In 1930 Cohen left Philadelphia and there was evidence that he is now located in California.
It appears from the record that Katz, through Cohen, loaned Albert E. Dutrieuille $2,500, taking as security a mortgage, dated September 12, 1924, eleven days before the Silverman mortgage was repaid, which provided for its repayment within six months, in monthly installments of $250. The mortgagor testified that all his payments were made to Cohen. He produced one check for $250, dated in December, 1924, which was drawn to Cohen's order and deposited by him in his personal bank account. According to the written statement submitted by Cohen at the settlement, Dutrieuille had made four payments, each in the sum of $250, on account of the principal. The settlement was had at *Page 146 the office of the Continental-Equitable Title Insurance and Trust Company (later taken over by the Pennsylvania Company), and a check for $1,577, dated February 25, 1925, to the order of Solomon Katz, was delivered to him in payment of this mortgage. The check was endorsed by Cohen for deposit and Katz satisfied the mortgage of record although he denied having endorsed the check. Evidently he received the money, otherwise he would not have satisfied the mortgage of record. The jury had an opportunity to compare the signature on this latter check with the alleged forged signature on the Northern Central Trust Company check. It was for them to determine whether either or both were forgeries.
Anna J. DeLande, also, on October 1, 1924, through Cohen, borrowed $1,300 from Solomon Katz on a mortgage, which was to be repaid in two installments, one of $800 and the other of $500. The $500 installment was paid January 21, 1925, and the $800, October 30, 1925. This mortgage was satisfied of record by Katz, November 5, 1925. The mortgagor had never met Katz. Her transactions were through Cohen and she made all her payments through him. Thus, there was evidence that Cohen received on these three mortgages not only interest payments but also payments on account of principal from three different people during the years 1924 and 1925.
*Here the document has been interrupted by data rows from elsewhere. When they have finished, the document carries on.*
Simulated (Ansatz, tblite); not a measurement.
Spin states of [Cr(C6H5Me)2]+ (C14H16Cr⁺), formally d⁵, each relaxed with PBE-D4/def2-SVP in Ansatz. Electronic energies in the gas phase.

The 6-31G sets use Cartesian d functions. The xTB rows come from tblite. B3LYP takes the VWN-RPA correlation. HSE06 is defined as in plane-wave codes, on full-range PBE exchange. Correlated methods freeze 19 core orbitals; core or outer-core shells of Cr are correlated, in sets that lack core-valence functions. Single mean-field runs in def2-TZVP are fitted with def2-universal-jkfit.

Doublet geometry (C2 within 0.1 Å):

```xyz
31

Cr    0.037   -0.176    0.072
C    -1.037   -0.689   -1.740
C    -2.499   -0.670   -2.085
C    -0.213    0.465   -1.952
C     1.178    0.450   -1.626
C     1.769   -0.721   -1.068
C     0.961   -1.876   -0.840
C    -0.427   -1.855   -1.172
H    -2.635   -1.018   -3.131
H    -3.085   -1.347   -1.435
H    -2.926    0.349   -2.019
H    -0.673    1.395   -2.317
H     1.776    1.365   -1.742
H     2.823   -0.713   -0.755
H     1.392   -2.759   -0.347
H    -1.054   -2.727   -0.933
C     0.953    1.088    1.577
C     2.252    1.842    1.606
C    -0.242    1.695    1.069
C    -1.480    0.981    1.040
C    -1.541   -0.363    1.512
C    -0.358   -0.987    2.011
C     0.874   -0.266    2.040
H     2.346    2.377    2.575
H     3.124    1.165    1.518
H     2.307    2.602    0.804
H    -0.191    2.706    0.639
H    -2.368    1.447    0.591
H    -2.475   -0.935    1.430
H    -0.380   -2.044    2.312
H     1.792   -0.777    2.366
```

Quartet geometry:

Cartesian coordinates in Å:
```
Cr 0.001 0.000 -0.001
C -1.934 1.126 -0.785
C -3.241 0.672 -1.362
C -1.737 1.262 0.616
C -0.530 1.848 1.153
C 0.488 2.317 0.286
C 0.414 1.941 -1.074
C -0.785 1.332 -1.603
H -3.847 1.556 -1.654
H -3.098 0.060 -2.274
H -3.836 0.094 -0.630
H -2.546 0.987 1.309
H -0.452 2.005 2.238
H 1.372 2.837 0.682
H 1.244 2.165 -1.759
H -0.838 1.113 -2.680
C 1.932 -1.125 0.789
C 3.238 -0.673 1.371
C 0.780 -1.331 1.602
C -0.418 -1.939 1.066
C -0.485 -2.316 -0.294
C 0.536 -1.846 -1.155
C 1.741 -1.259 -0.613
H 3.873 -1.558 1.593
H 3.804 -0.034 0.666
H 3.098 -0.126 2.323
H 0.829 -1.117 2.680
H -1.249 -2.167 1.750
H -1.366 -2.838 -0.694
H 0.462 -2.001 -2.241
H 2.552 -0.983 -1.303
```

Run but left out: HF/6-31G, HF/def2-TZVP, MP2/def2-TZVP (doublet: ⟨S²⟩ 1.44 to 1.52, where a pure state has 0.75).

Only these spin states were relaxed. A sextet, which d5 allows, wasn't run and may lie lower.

In 1924 Katz filed with the personal property tax collector his return for 1925 showing taxable securities to the extent of $8,500. In 1925 he filed his 1926 return, in which he swore he had no taxable securities, and in 1926 he filed his 1927 return showing that he had no mortgages, notwithstanding he admitted receiving interest on the Silverman mortgage to September, 1926. For the years 1928 to 1939, inclusive, he made no return.
Early in May, 1938, the mortgaged property was sold and it was then discovered that the Katz mortgage had never been satisfied. The broker who negotiated the *Page 147 sale called upon Katz, who then for the first time denied having received the money from the Northern Central Trust Company. On May 11, 1938, Katz assigned this mortgage to his nephew, Gushner, the appellee, allegedly for the consideration of $500, although he said it was worth $1,000 and knew that on the record it was the first lien against the premises described therein and, if unpaid, was amply secured. About one week later, the assignee of the mortgage started foreclosure proceedings, claiming $1,000 with interest from March 11, 1924, to May 18, 1938. At the trial plaintiff reduced the amount of his claim by allowing a credit for the interest paid for two and a half years. Of course, if interest actually was paid for that period, and that was for the jury to decide, it would have a bearing on the question whether Katz received the money on the $853.50 check. Neither Katz nor his assignee was able to produce either the bond or mortgage. Katz offered the excuse that these papers were kept in an upstairs bedroom until 1932 when one of his children married and took possession of the room. He said he thereupon removed all his papers to the cellar of his home. When the broker who sold the property in 1938 spoke to Katz about these papers, the latter told him that a search of the cellar was unsuccessful and he concluded that they had been thrown out by his wife as "rubbish."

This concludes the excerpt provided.